ChemAxon, a provider of chemistry software solutions and consulting services for life science research, and Keymodule, a developer of chemical structure based data mining solutions, have announced the integration of the CLiDE OCSR software within ChemAxon’s technology and the rights to sell CLiDE.
ChemAxon has extensive capabilities for extracting and working with structures from English, Chinese, and Japanese text documents. These text mining capabilities are implemented throughout ChemAxon’s products – such as JChem for Office, Instant JChem and Marvin – as well as it’s text mining toolkits such as Document to Database to automatically extract chemistry from document archives.
However, there is a significant amount of chemistry in documents presented in structure images. The addition of CLiDE for structure recognition from structure images, completes ChemAxon’s capabilities and enables users to retrieve valuable chemistry related data in any document or archive.

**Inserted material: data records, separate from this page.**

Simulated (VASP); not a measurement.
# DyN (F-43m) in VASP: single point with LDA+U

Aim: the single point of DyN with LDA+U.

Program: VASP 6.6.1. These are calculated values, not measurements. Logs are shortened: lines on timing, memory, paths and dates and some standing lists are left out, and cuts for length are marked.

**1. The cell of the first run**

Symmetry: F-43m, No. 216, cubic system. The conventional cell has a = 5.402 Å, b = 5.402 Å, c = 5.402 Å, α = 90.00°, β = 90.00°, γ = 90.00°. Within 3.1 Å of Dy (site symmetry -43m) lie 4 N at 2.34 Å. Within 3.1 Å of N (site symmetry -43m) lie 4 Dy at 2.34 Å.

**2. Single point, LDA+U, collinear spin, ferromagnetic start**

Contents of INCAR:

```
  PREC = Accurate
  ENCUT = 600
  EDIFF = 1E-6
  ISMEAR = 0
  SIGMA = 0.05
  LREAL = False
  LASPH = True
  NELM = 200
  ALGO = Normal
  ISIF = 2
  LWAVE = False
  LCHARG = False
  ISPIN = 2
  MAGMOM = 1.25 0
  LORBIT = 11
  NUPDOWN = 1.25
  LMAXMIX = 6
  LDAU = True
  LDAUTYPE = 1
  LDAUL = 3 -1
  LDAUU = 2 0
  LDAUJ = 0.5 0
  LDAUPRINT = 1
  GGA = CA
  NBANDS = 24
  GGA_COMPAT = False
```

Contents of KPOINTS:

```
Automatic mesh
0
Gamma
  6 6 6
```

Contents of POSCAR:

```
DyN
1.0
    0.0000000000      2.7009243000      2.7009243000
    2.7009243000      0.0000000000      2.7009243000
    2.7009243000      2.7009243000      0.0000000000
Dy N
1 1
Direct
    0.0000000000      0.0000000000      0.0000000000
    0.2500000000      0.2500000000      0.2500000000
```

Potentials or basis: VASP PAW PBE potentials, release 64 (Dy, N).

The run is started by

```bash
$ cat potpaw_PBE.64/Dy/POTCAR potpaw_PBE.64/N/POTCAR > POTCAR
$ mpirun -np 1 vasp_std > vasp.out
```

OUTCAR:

CLiDE provides a fast and accurate (98 per cent in some test cases), technology for the extraction of chemical structures from PDF, MS Office and image files, including journal publications, internal documents and patents. A key feature is the ability to flag potential errors at the individual structure level to facilitate manual correction.
By integrating the two technologies, robust automated systems for the routine mining of chemistry in repositories and information systems and for research chemists can be created. This will provide a simple way to extract and use chemistry in day to day documents through ChemAxon’s research tools.